Monday, October 30, 2006


Mr. President, search no further…

I am not a great housekeeper. I prefer to live in a laid back, I’ll get around to it later atmosphere. Therefore, I should not own a Boston terrier. To co-exist happily with a Boston, you really need to be a fastidious, organized, always straightening, whacked-out cleaning machine. Otherwise, you will find yourself amid ankle high destruction the likes of which you will never see again. Dropping something and having it actually hit the floor will be a thing of the past. Because in the home of a Boston, her keen instincts will let her know when any item has left your fingertips and she will have snatched the object out of mid-air and taken it to her favorite spot and demolished it within nanoseconds, before you even realize you have dropped it. Daisy is no exception to the Boston rule. She is always within 2 inches of my feet and ready on a moment’s notice to bolt into action and grab up any falling goodie for her amusement. I am a bit clumsy, and tend to drop things a lot, so I am a constant source of enjoyment for my sweet Weapon of Mass Destruction.

I am not able to leave things on tables, take off my shoes, have cushions on my couch or loveseat, or leave any room open to the rest of the house. I have had to put a lock on my bedroom door, because Daisy has figured out how to open it and invade my room in a whirlwind of annihilation of all belongings I hold dear. I have to be constantly on the look out for contraband.
(some items found in the couch)
Out of the corner of my eye one morning, I glimpsed something shiny sticking up between the cushions on my couch. A steak knife!!! Sharp point up. Thank goodness I am a loner and never have anyone to my home! Someone might have had a fairly embarrassing visit to the local emergency room. At least on that morning, the cushions were still on the couch. Most of the time, Daisy pulls them off and drags them around the house to use as step stools to get up on other furniture. She is very adept at fashioning tools.

She has broken into the locked bathroom somehow, and stolen my Lady Schick electric razor, which I found on the couch cushion on the floor in the dining room, chewed into several pieces and spit out, apparently in favor of some more enticing morsel at the moment.

I had to take my glasses in a baggie to Jacob (he is an optician and my eye guy…) to have repaired because Daisy had devoured them and left only one lens and a bit of one arm. I have since been informed they are far beyond repair and will need to be replaced. Now I am afraid to tell Jacob that she snuck into my room the other night while I was cooking dinner—I thought the kitchen seemed strangely easy to maneuver, but it didn’t dawn on me it was because Daisy was not underfoot---and ate the arm off my reading glasses. Maybe he will read this and take sympathy on his poor old mom and offer to repair them without a lecture. Speaking of lectures, my mother constantly tells me I need to give Daisy something to chew on. She suggests a towel tied in knots. A smart suggestion if we were dealing with the everyday, generic model of dog. But we are dealing with a Boston terrier. So I explain that I buy a box of rawhide chews every week, I have thrown away several chewed and shredded towels, socks, underpants and a blouse and Daisy has so many “toys” I can barely navigate around my house. The only toy I have found to date that Daisy is incapable of destroying is an empty 2 liter bottle, with about one half the air squeezed out and the cap on. It is loud and bounces away from her, keeping her happily occupied right up until she spots something of great sentimental value to me. Then it is “screw the bottle, I’m gonna obliterate mom’s favorite picture…” I have also found that empty 2 liter bottles are a joy to step on in the middle of the night. They have centrifugal force and absolutely no “give” and can send even a hefty human being flying.
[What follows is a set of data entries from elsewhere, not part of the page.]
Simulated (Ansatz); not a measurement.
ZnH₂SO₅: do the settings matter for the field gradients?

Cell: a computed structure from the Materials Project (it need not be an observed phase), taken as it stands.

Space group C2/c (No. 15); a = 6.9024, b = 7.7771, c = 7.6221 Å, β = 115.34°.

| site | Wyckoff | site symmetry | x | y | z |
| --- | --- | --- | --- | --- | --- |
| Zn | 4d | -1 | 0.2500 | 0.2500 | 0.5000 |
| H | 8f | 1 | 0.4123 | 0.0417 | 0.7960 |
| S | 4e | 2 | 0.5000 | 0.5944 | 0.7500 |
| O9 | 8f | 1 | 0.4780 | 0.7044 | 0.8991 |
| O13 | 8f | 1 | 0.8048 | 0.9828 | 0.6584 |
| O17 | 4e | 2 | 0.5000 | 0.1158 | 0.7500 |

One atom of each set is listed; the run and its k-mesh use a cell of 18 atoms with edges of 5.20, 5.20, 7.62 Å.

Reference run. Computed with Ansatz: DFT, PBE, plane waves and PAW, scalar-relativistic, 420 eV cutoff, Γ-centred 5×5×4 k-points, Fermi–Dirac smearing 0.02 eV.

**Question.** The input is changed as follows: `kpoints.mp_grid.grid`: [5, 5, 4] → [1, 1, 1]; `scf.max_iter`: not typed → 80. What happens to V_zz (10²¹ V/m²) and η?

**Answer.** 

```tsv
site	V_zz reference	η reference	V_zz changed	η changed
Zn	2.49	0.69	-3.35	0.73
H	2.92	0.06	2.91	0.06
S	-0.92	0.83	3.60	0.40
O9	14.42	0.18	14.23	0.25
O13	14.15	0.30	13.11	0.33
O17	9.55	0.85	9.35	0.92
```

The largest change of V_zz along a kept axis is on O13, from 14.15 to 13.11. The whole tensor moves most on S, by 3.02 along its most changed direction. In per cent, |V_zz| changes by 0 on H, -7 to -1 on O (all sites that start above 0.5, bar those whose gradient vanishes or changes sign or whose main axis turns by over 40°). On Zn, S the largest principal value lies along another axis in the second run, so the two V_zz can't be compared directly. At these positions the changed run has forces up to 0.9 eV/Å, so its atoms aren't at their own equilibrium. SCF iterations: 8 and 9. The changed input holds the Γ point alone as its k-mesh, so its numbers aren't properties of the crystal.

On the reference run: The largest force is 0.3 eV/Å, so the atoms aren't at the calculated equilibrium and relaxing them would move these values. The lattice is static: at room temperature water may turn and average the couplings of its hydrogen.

I now have a box in my living room for shoes. When I take off my in-the-house-shoes, I have to get them into the box instantly and get the shoes I am going to wear on my feet just as quickly or they will be lost into the black hole of Daisy’s hippo sized mouth. My once comfortable shoes now have no insoles. I walk on a woody feeling shoe base thanks to my dear hooligan.

Pup and Daisy are both trained to Piddle Pads. Pup took to them happily and has rarely missed the mark. She prances over to the nearest pad and quite daintily does her business, then looks around for applause and saunters off. Daisy, on the other hand, thinks used Piddle Pads are much more useful for throwing up into the air to watch the “contents” scatter. After which, we all know what happens to things between the air and hitting the ground…

Any semblance of home decoration has given way to a plethora of boxes, locks and shelves to protect my few salvageable treasures from Daisy’s wrath. What can’t be packed away or put out of reach has been chewed up and spat out like so much trash. When Jacob was a baby, I proudly told people I didn’t need to child proof my house; that I had taught him what he was allowed to touch and what was off limits. And it was true. Jacob was a wonderful kid who learned quickly and was eager to please. Nothing like Miss Daisy. She is insistent upon teaching me that nothing I have has any value to her except as a means to ease the nagging throb of gums that need exercising.

I felt a surge of hysteria when I noticed a few days ago that the back of my dining room chair was chewed up. My beautiful pristine solid pine furniture was a mangled shell of its former self. I may have to take the table and four chairs apart and store them in a box…why have furniture when I can have a Boston terrier? Seems like a fair trade.

So, Mr. President, search no further, the Weapon of Mass Destruction that continues to elude you is right here...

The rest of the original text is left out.